Touring in support of her two latest CDs Symphony and A Winter Symphony (Manhattan), the red dress clad chanteuse opened with the current cut "Fleurs Du Mal," a highly orchestrated rocker that sounded like it could've come from Trans Siberian Orchestra's cannon. But that electricity instantly shifted to serenity come the beautiful new age ballad "Let It Rain," along with the serene and delicate "Symphony."
Outside of her own material, the first act of the gala evening also included two curious covers. Louis Armstrong's "What a Wonderful World" was transformed from an easygoing jazz giant into a silky serenade, amplified further by Brightman's gorgeous silver gown. She also addressed Kansas' "Dust In the Wind," framed acoustically at first before exploding with a rich symphonic undercurrent.
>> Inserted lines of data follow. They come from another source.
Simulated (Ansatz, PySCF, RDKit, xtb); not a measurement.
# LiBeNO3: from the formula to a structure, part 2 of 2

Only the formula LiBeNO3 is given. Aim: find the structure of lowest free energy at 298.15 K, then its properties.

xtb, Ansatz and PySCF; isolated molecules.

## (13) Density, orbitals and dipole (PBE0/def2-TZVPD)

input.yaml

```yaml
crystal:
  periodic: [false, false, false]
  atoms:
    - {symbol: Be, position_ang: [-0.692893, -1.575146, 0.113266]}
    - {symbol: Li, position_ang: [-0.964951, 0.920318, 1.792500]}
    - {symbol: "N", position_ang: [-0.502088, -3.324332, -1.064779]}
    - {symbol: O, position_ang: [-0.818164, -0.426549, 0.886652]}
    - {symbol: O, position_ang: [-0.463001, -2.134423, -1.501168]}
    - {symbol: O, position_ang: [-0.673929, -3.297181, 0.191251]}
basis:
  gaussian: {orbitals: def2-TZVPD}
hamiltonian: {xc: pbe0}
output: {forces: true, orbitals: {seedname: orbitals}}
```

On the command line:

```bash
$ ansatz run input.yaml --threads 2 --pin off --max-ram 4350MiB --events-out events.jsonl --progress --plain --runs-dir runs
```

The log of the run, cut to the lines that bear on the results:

The second act showcased additional variety, such as her Kate Bush-like "You Take My Breath Away" and "The Phantom of the Opera," which found her range reaching the heavens (even if her vocal runs were a bit over the top towards the end). She addressed the sounds of the season on just a handful of occasions via the touching "I Believe In Father Christmas" and the timeless "Ave Maria," the latter of which featured the album's original duet partner Fernando Lima as an eloquent surprise.
However, there were a few missteps in the latter half, starting with a foolish "Alice In Wonderland" skit and an even more bizarre "Little Redding Riding Hood" segment that found Brightman riding a bicycle suspended in midair. Nonetheless, the evening including breathtaking production come "Attesa" (which found her swaying on a swing as rose petals fell) and the slickly choreographed classical/club combo cut "Running," featuring Brightman and her eight dancers performing lying down as their images were reflected on a floor to ceiling screen. It was a fitting finale to an unpredictable event that found this celebrated singer connecting with just as much vocal quality as colorful spectacle.